Unified Supply Chain – Common Organizational Challenges

Unified Supply Chain – Common Organizational Challenges

Article Data & AI

Being able to strategically manage spend helps organizations in several ways. Companies can become more efficient by improving their supply chain alignment and supplier relations, as well as boosting category management and lowering costs. However, many organizations face a myriad of challenges related to their spend analysis efforts. In this article, we will take a look at the most common ones we’ve seen in our projects at clients.

1. No visibility on spend due to bad data management

One of the biggest problems organizations currently face is that the data needed to conduct a proper spend analysis is often spread out across a multitude of internal and external systems, scattered around the business or even stored locally, such as Microsoft Excel files. If you want to have visibility on your spend, you have to collate the data and process it for deduplication, cleansing and classification to be able to provide the right insights.

2. No strategic managed spend

Strategic spend management involves the careful planning of your business expenses. Many businesses use a great variety of suppliers, often offering the same- and/or exchangeable products at different costs. But without a procurement strategy in place, not knowing which supplier is offering the best deal – and buying items when you run out of them as opposed to purchasing them in advance and in bulk at lower costs – can cause serious issues further down the line. Being strategic and applying the best spend practices will not only save you money but ensure that your company has a healthy cash inflow to support your outflow.

3. A great number of purchase orders

Each purchase order (PO) has its own overhead; it requires a level of care to ensure the PO is handled successfully, such as administration, tracking, and the handling of an order. If your business has a great number of them, you might benefit from having greater insight into how many you purchase monthly so that you can consolidate your purchases. Batch orders with your supplier to get discounts and eventually cut down your number of POs moving forward. By better managing your POs in this way, you’ll save your company time and resources, making your operations more efficient. 

4. Too many suppliers

More suppliers and more frequent ordering can make it difficult for a business to keep on top of its PO’s. There is such a thing as having too many suppliers. While common across many industries, it’s not efficient for an organization to buy different products or services across a spread of different suppliers. Many suppliers offer the same materials, so it makes more business sense to buy from as few suppliers as possible and negotiate with those to get the same materials at a better cost price. This comes down to relationship management. Having better supplier relationship management will lead to better deals and reliable service.

5. A long tail of spend

In procurement, the ‘long tail’ is any spend not methodically managed. 80% of purchasing spend is covered by just 20% of suppliers, while the remaining 20% forms a long tail of suppliers with ever-smaller budgets and little control over pricing structure. The goal for many businesses is, therefore, to reduce the long tail of suppliers and move the spend to strategic suppliers.

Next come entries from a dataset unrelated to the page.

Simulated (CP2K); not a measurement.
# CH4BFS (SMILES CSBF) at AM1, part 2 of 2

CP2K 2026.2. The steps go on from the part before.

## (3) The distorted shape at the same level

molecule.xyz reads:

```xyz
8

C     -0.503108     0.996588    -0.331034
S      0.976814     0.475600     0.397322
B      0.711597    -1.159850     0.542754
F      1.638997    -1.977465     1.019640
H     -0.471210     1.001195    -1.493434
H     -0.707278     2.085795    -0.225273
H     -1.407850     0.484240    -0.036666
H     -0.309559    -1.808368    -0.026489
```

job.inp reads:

6. No insight means no potential to optimize

If an organization’s spending decisions aren’t based on the company’s data, most of that decision-making is going to be expert judgement or even guesswork. The challenge here is if you don’t have the insight then there’s no possibility to optimize. Any business that is busy managing lots of PO’s and supplier relationships will mean they don’t have the time to properly strategize and will miss out on valuable insights. Take action to have insight and be able to optimize your spending, waste less time and free you up on your main business objectives.